Next article: Friday Q&A 2010-01-08: NSNotificationQueue
Previous article: Friday Q&A 2009-12-18: Highlights From a Year of Friday Q&A
Tags: cocoa fridayqna runloop
Friday Q&A 2010-01-01: NSRunLoop Internals
by Mike Ash  

It's the first Friday of the new year, and that means it's time for the first Friday Q&A of 2010. This week, I'm taking Dave DeLong's suggestion of talking about NSRunLoop internals.

If you want to understand something as thoroughly as possible, you should build one yourself. That's a little too much for a blog post, so rather than build a complete implementation of NSRunLoop, I'm going to take the second-best route and plan out the key features of its internals in pseudocode.

CoreFoundation
On the Mac, NSRunLoop sits on top of its CoreFoundation equivalent, CFRunLoop. Most of the smarts are there, and the Cocoa side of things is mostly a wrapper. For this discussion, I am going to ignore this layering, and examine NSRunLoop as a single, standalone entity. From this perspective, CFRunLoop can be considered to be an implementation detail.

Autorelease Pools
One of the basic things that NSRunLoop does in manage autorelease pools, both for itself and for any code that it calls. Since autorelease pools are fairly straightforward compared to the rest, and will just serve to clutter things up, I will ignore this aspect of NSRunLoop's functionality.

Fundamentals
Most of the mysteriousness in NSRunLoop is in its various run methods. What goes on in there? How does it all work?

The -run method is pretty simple, since the documentation describes it in terms of -runMode:beforeDate::

If no input sources or timers are attached to the run loop, this method exits immediately; otherwise, it runs the receiver in the NSDefaultRunLoopMode by repeatedly invoking runMode:beforeDate:.

Its implementation must therefore look something pretty close to:

    - (void)run
    {
        while([self hasSourcesOrTimers])
            [self runMode: NSDefaultRunLoopMode beforeDate: [NSDate distantFuture]];
    }
The -runUntilDate: method is similar:

If no input sources or timers are attached to the run loop, this method exits immediately; otherwise, it runs the receiver in the NSDefaultRunLoopMode by repeatedly invoking runMode:beforeDate: until the specified expiration date.

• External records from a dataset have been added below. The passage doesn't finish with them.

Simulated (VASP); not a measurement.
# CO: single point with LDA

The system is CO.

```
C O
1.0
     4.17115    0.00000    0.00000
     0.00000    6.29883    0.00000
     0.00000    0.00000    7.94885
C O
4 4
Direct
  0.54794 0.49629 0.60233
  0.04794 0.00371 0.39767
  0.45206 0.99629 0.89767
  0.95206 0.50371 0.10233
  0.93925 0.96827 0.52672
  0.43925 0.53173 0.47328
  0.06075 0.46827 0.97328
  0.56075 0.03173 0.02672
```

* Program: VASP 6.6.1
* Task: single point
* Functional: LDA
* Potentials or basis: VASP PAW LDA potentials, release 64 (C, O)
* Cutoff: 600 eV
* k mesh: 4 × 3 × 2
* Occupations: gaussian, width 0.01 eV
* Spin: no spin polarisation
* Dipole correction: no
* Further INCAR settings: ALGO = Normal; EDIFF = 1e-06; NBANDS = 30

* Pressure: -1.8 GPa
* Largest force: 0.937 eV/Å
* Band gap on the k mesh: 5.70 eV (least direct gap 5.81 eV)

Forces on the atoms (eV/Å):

Its implementation would then be like this:

    - (void)runUntilDate: (NSDate *)limitDate
    {
        while([self hasSourcesOrTimers])
        {
            [self runMode: NSDefaultRunLoopMode beforeDate: limitDate];
            
            // check limitDate at the end of the loop to ensure that
            // the runloop always runs at least once
            if([limitDate timeIntervalSinceNow] < 0)
                break;
        }
    }
That was easy enough. How about -runMode:beforeDate:, then? Well, that's where all the complication lies.

Input Sources
As described in Apple's Run Loops programming guide, a run loop contains two types of sources: inputs and timers. An input source is basically some kind of external signal from outside the runloop itself.

In Mac OS X, input sources are mach ports. While things like NSFileHandle and CFFileDescriptor may give the appearance of connecting non-mach-port things into the runloop, this is actually fake! They monitor their file descriptor sources on a dedicated thread, then signal back to the runloop over a mach port.

(This may have changed in 10.6, which now has APIs which are capable of monitoring both mach ports and file descriptors at the same time. However, the fundamental fact remains that mach ports are the major input source used on OS X.)

Most people's eyes glaze over when they hear about mach ports. They're not very well known, nor well documented. And personally, I don't know them all that well myself. Because of this, I'm going to explore an alternate NSRunLoop which uses file descriptors as its input sources instead. The fundamentals are the same, and file descriptors are more readily understandable to most people.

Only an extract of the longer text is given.